9. Ou se trouve la-station de metro la-plus proche

Translation – Where’s the nearest metro station? 

Ou se trouve la-station de metro la-plus proche (pronounced as oo-suh-trOOv-lah-stah-syon-duh-MAY-tro lah-ploo-prosh) means where’s the nearest metro station? This is an important phrase that may save you a lot of trouble.

Imagine being stranded in a strange place and you can’t get anybody to understand that you’re looking for the nearest metro station! Learn it, and learn it well – for your safety.

When you learn this phrase, you’ll also know how to say where is it? (ou se trouve) which literally translates to where is it found?. Here is another handy phrase you can make out of it – ou est le-commissariat de-police?

Which means where’s the police station? Pronounced as oo-suh-tr-OO-v-luh-com-mee-SAHReeah-duh-poLEES.

10. Je t’ aime

Translation – I love you

You can’t not know how to say I love you when in the city of love! What if you find love on the road!?

How do the French say I love you?

Adorer is the French word for to love. But you only use this when referring to things rather than people. Say for instance you want to say I love this place, song, or book. That’s when you use the word adorer. 

When you want to say love with reference to a person, you use the word je t’ aime (zhuh-TEM). Typically, aimer means like however in this context it is understood as love. Make sure you use it wisely.
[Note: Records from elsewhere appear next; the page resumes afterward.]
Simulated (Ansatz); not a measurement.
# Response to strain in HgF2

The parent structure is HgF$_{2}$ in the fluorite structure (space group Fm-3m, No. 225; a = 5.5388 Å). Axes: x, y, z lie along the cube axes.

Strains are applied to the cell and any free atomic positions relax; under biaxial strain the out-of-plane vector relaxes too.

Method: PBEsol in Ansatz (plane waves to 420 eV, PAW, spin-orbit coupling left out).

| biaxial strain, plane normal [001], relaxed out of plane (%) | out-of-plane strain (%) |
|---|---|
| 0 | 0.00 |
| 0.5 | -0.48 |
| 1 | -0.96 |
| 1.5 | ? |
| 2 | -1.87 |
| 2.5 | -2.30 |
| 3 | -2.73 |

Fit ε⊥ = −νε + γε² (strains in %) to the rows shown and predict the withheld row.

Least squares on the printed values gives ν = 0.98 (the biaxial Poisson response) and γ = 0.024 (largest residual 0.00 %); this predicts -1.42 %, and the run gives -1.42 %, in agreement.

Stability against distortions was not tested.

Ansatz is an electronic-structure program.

Different Ways to Learn and Pronounce French for English Speakers 

Tourist Paris

Learning a new language like French can stimulate your brain. It can also improve your listening and memory skills. However, if you want to speak like a native, you need to get the accent and pronunciation right.

One of the easiest ways to learn French or any other language is by signing up for an online one-on-one class. The advantages of an online course are that you can learn wherever you go by switching on your smartphone.

Another way to improve your pronunciation is by listening to French Podcasts that are for French speakers. Listen in your car, on the way to the office, gyms, etc. and familiarize yourself with their accents and speech patterns.

Finding a conversation partner who is good in French is also a smart way to learn French quickly. It can be either done online or in-person if you are lucky enough to have a native speaker friend. A fun and easy way to learn French is by listening to songs. You can learn and sing along, and in no time, you will be speaking like a native speaker.